Meanwhile, sirens sounded across Tel Aviv, central and southern Israel, warning residents to take to bomb shelters in the face of rocket fire from Gaza.
The six-hour pause in Israeli air strikes began at 9am on Tuesday as part of a proposal unveiled by Egypt on Monday intended to lead to a full ceasefire and talks on a long-term agreement.
Hamas rejected the plan, saying it had not been consulted and its demands were not being met. According to the Israeli military, more than 50 rockets were fired into Israel before air strikes were resumed.
But there were inconsistent messages from Hamas. Its military wing, the al-Qassam Brigades, robustly rejected the proposal as a "surrender", saying "our battle with the enemy continues and will increase in ferocity and intensity". But Hamas spokesmen in Gaza said the Islamist group had not received an official ceasefire proposal, and its demands must be met before it lays down arms.
Mussa Abu Marzouk, a Hamas leader based in Cairo, said on social media that the organisation was "still in consultations. The movement has yet to take an official position on the initiative."

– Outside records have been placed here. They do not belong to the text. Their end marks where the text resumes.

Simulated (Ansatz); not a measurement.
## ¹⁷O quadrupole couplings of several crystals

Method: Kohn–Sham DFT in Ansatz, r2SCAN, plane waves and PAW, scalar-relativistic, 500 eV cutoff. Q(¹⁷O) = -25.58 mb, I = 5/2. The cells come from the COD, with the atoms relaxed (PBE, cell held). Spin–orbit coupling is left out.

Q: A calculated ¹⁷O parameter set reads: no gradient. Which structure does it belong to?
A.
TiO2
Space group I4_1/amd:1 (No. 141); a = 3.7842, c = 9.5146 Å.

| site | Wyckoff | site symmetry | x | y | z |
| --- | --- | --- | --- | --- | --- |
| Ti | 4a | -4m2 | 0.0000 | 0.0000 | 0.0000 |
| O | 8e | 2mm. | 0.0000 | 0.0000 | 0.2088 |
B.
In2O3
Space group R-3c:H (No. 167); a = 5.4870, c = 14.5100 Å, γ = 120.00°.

Hamas is deeply distrustful of the Egyptian regime, although Cairo has been a key player in brokering ceasefires to end previous conflicts between Israel and Hamas. President Abdul Fattah al-Sisi has since outlawed the Muslim Brotherhood, Hamas's ideological parent organisation.
Hamas and other Palestinian leaders are also likely to be suspicious of Middle East envoy Tony Blair, acting as an interlocutor between Israel and Egypt. He is seen as a defender of Israel's interests.
Hamas has set out its key demands for ending rocket fire, which include the lifting of Israel's eight-year blockade on the Gaza Strip, the opening of the Rafah border crossing with Egypt, and the release of more than 50 Palestinian prisoners recently rearrested by Israel after freeing them in exchange for the kidnapped Israeli soldier Gilad Shalit in 2011.
The US secretary of state, John Kerry, who urged all parties to support a ceasefire, said in Vienna: "I cannot condemn strongly enough the actions of Hamas in firing rockets in multiple numbers in the face of a goodwill effort to offer ceasefire."
Despite the resumption of action, Israel might be anxious about getting drawn deeper into a confrontation in Gaza. It might have calculated that its bombardment has achieved its goal of weakening Hamas. It does not want to deal a fatal blow to Hamas, for fear that more radical groups would fill a power vacuum.